COSC 201: Computer Organization

Lab 10: Data Caches

Purpose
Learn how caches affect program performance.
Method
Work in teams of 2 to analyze the effects of different cache organizations. We will use MIPS code and the MARS MIPS simulator for this lab. Although the code is in a different assembly language, you should be able to see how it works. The matrix multiplication in MatMult.s does the standard three loop algorithm for multiplying two matrices. The version in MatMult3a.s uses block multiplication (see pages 427-430 in the text).
Preparation
Read chapter 5 in the text.
Files to Use
version1: MatMult.s, MatMultDriver.s
        version2: MatMult.s, MatMultDriver2.s
version3: MatMult.s, MatMultDriver3.s
        version3a: MatMult3a.s, MatMultDriver3.s
(note: files with the same name are the same)
          All files in a zip file
Cache diagrams -- can be used to map cache usage, make as many copies as you need. (Word version of diagrams)
What to Hand In
Each team must turn in a written report . The report should explain how the different types of data cache affect performance, and how alternate program organization can take advantage the cache characteristics.
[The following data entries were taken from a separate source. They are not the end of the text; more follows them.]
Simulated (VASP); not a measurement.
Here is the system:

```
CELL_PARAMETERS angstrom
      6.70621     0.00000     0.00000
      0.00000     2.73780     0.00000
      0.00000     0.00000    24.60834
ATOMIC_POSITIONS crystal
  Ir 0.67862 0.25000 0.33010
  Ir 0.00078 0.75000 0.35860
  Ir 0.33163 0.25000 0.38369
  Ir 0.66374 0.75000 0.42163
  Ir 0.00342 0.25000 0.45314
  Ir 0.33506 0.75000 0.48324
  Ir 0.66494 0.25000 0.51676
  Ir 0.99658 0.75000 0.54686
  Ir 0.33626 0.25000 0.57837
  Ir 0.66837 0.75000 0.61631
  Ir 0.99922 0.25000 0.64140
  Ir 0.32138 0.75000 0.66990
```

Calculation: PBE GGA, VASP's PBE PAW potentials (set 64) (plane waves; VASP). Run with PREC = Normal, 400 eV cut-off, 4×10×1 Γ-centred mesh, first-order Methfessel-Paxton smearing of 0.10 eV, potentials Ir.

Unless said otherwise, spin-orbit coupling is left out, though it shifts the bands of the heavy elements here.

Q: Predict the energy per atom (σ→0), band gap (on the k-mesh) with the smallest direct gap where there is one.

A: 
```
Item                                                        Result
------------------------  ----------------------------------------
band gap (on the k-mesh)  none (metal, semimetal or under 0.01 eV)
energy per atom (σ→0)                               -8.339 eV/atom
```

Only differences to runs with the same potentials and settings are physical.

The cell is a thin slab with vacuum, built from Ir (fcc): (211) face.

The basic program is simple matrix multiplication: Z = X * Y, where X and Y are square matrices. Different versions of MatMultDriver will have different memory layouts or different size matrices. MatMult uses the standard three loop matrix multiplication algorithm, whereas MatMult3a uses a block multiplication algorithm.


Version 1

The matrices to be multiplied in this version are 8x8 matrices of integers, contiguous in memory (as you can see from the data portion of MatMultDriver.s)

In the MARS simulator select the Data Cache Simulator from the tools menu. For the first run of the program, set the cache parameters as follows:

        Placement policy: Direct Mapping
        Number of blocks: 256
        Cache Block size(words): 1

Load the MatMult.s program from the version 1 file. Set break points for the line just before the jal MatMult line and for the line just after. Assemble the files (assemble all in directory, no delayed branch). Run the simulation to the break point, click to connect the data cache simulator. Run to the second break point. Disconnect the data cache simulator. Run to the end. Note: we use the break points so we are counting the cache performance only for the multiplication, not for the printing of the matrices.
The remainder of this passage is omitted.